Saturday, 17 June 2017

Mrs May is right to decide on an INQUIRY into Grenfell Tower fire

Today, 17th June, it has been announced that 58 people have died as a result of the Grenfell Tower fire which occurred on 14th June.  There has been debate about whether the correct legal response is an inquest or an inquiry.  The Prime Minister has announced that there is to be an inquiry led by a judge.   Fuller details of the inquiry are awaited but it seems likely that it will be held under the Inquiries Act 2005.

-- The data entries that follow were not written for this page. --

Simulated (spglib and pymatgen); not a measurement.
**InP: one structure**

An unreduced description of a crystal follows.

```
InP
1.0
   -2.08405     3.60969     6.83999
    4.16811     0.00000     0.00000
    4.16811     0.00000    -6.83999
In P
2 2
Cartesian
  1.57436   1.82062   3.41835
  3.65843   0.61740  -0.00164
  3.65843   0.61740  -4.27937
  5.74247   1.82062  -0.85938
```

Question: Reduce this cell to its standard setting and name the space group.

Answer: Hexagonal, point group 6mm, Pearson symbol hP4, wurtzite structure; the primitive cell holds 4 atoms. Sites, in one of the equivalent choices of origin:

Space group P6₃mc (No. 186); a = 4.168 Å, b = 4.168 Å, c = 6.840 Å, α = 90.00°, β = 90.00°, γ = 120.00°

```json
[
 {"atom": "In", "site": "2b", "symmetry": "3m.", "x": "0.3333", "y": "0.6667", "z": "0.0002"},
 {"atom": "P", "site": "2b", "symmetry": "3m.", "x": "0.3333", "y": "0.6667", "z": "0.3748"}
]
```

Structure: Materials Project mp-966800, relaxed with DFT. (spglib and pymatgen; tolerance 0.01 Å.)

It is not that the Inquiries Act 2005 is a perfect tool because the legislation gives Ministers considerable power in relation to certain aspects of an inquiry.  Criticism of the Act may be seen in this Select Committee report at paragraphs 197 and 198.   The Act replaced the Tribunals of Inquiry (Evidence) Act 1921 and was hurriedly enacted as part of the so-called "wash-up" process just prior to the 2005 general election.  Nevertheless, the Act was subjected to post-legislative scrutiny by a Select Committee which made 33 recommendations - Committee Report 11th March 2014.


The Committee noted - Page 90 para. 6 - that "Where public concern extends significantly beyond a death itself to wider related issues, an inquiry may be preferable to an inquest. If such issues emerge in the course of an inquest, consideration should be given to suspending the inquest and appointing a senior judge as chairman of an inquiry under the Inquiries Act 2005."

If the inquiry is under the 2005 Act then it will be vital to ensure that the terms of reference (section 5) are sufficiently wide to enable all aspects of fire safety in this type of building to be investigated and recommendations made. The Prime Minister has indicated that representatives of victims will be consulted about the Terms of Reference.  Victims and families will also received State funding for legal representation.

Public concern certainly extends well beyond the tragic deaths at Grenfell Tower.  There are many similar blocks of flats.  It also appears that serious concerns arise regarding the cladding of the building - see, for example, The Guardian 15th June.

INQUEST has helpfully set out a number of reasons why the interests of the bereaved families, survivors and the public at large are likely to be better served by a wide ranging judicial public inquiry rather than an inquest - INQUEST - Statement on Grenfell Tower Fire

For the reasons given by the Select Committee and by Inquest, Mrs May is right to order an inquiry.

See also LAG 2014 - Public Inquiries (pdf) 



Note on legislation:

Coroners and Justice Act 2009 - this usually requires a Coroner to suspend an inquest in cases where an inquiry is set up under the Inquiries Act 2005.   See 2009 Act section 11 and Schedule 1 paragraph 3.

For an inquest to be suspended the inquiry has to be under the Inquiries Act 2005, the Lord Chancellor has to request suspension of the inquest, the inquiry has to be conducted by a "senior judge" which is defined as a Judge of the High Court, Court of Appeal or Supreme Court.  The Lord Chief Justice has to approve the appointment of the judge.  Most importantly, the terms of reference of the inquiry must include the purposes set out in the 2009 Act section 5.